Divorce is by nature a messy process, and it’s common to make mistakes.

Some are small (forgetting that one dinky investing account), and some are big (not addressing a major issue like taxes thoroughly in your decree).

If you are wrapping up a divorce, you may find that mistakes were made.

Below I’ll outline the most common mistakes I see and guide you in how to address them.

Not Reading Your Divorce Decree

By the time your decree was finally drafted, you may have been so sick of the process that you just signed it without reading it. Granted, your attorney will have reviewed it — but they are human, and they can err.

If you haven’t read your decree, sit down right now, pen in hand, and read it.

Underline or highlight anything you don’t understand. Then get in touch with your attorney and start asking questions.

Your Divorce Decree is a legally binding document, and you want to be sure you understand all your rights and responsibilities.

You also want to be sure that you receive all assets due to you, and the best way to make sure of this is to read the document that enshrined your settlement.

Read: Top 10 Mistakes to Avoid in Your Divorce


Failing to Understand Your Divorce Decree (And Not Speaking Up)

Maybe you read your decree, but it was written in such a way that it was hard to understand…so you signed it anyway. The fix is the same.

Grab a pen, grab your decree, read it, and mark all the parts you don’t understand. Then, call your attorney and ask your questions.

Once again, your Divorce Decree is a legally binding document.

It enshrines your settlement agreement, and if there are sections you don’t understand, you may find yourself in violation of court order, paying taxes you don’t owe, or losing out on assets that should be yours.

Read: How to Hire a Divorce Lawyer


Failing to Consider Taxes in Your Settlement Agreement

Speaking of taxes, if you didn’t consider the tax consequences of your settlement agreement, you need to do some damage control.

What do I mean?

Let’s say you are the younger spouse, who’s still working but earning less than your ex-spouse. Maybe you want to make a major purchase down the road like a house, but you were awarded only retirement assets.

Those assets can’t be touched without triggering penalties until you reach age 59½. So, you may be stuck either putting your dreams on hold or paying penalties on top of income taxes to get at the money you need.
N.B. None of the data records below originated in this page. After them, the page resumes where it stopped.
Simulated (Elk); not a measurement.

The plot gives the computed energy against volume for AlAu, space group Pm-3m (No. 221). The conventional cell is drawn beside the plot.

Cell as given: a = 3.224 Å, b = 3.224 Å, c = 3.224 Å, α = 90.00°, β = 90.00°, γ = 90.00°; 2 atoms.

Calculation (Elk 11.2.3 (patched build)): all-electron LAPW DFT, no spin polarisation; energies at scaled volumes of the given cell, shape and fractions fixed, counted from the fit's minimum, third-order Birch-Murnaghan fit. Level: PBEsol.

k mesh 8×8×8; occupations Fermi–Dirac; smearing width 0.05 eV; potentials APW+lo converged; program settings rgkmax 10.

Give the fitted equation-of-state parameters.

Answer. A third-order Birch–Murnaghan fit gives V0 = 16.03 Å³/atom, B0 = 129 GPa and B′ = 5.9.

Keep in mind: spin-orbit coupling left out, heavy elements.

Or, say you were awarded mostly non-retirement assets, but you don’t need to access them because you are still working. Let’s also say that your ex-spouse had a very different investment style from you, and now you own investments that don’t suit you at all. You may be stuck with a big capital gains tax bill if you end up overhauling those investments to fit you better.

What to do?

Hire a professional to help you navigate these challenges.

While not insurmountable, you’ll likely need the input of an expert to get where you want to go with as little damage as possible. You might engage a CPA, CERTIFIED FINANCIAL PLANNER™ Professional, or Certified Divorce Financial Analyst™.

These are all experts who can help you make sound decisions in a tax-aware manner.

Read: Understanding Taxes After Divorce


 Not Implementing Your Decree in a Timely Fashion

Fatigue strikes again! I sometimes have clients walk through my door with Divorce Decrees that are old enough to be walking on their own, but that they haven’t yet implemented.

Don’t’ let this be you!

It is vital that you implement your decree as soon as possible once the ink on the judge’s signature dries.

Why?

Because failing to act timely may mean you don’t get the assets you were awarded.

Say you were awarded an investing account but never had it re-titled. Say that your ex-spouse, seeing your error, moves money out of that account and puts it somewhere you can’t see it.

If you want that money, you’re going to have to take them back to court.

If you’ve failed to implement your decree so far, don’t delay any further.

Read it, mark it up, and get started.

If you aren’t sure how to implement, call your attorney and ask.

You can also hire a professional like a Certified Divorce Financial Analyst to guide your implementation.

An experienced CDFA will have guided multiple people through the process, and they can help you wade through the sea of paperwork you may be facing.

Read: Investment Basics for Your Post-Divorce Life


Failing to Plan for Your Post-Divorce Life

If the process was long, the divorce bitter, and your ability to cope with the stress limited, chances are you had trouble seeing beyond the finish line.

This is a key error.

One of the few silver linings of divorce is the opportunity to start fresh and move forward in a positive direction. But you can’t do that if you never looked that far in advance.

The fix here is multi-pronged.

First, dream a little bit. What did you never get to do that you always wanted to do? What was missing in your married life that you might be able to add to your single life? What goals are really important to you?

Next, consider whether you can reach those goals on your own.

If you can, make a plan to get there, and get started implementing that plan.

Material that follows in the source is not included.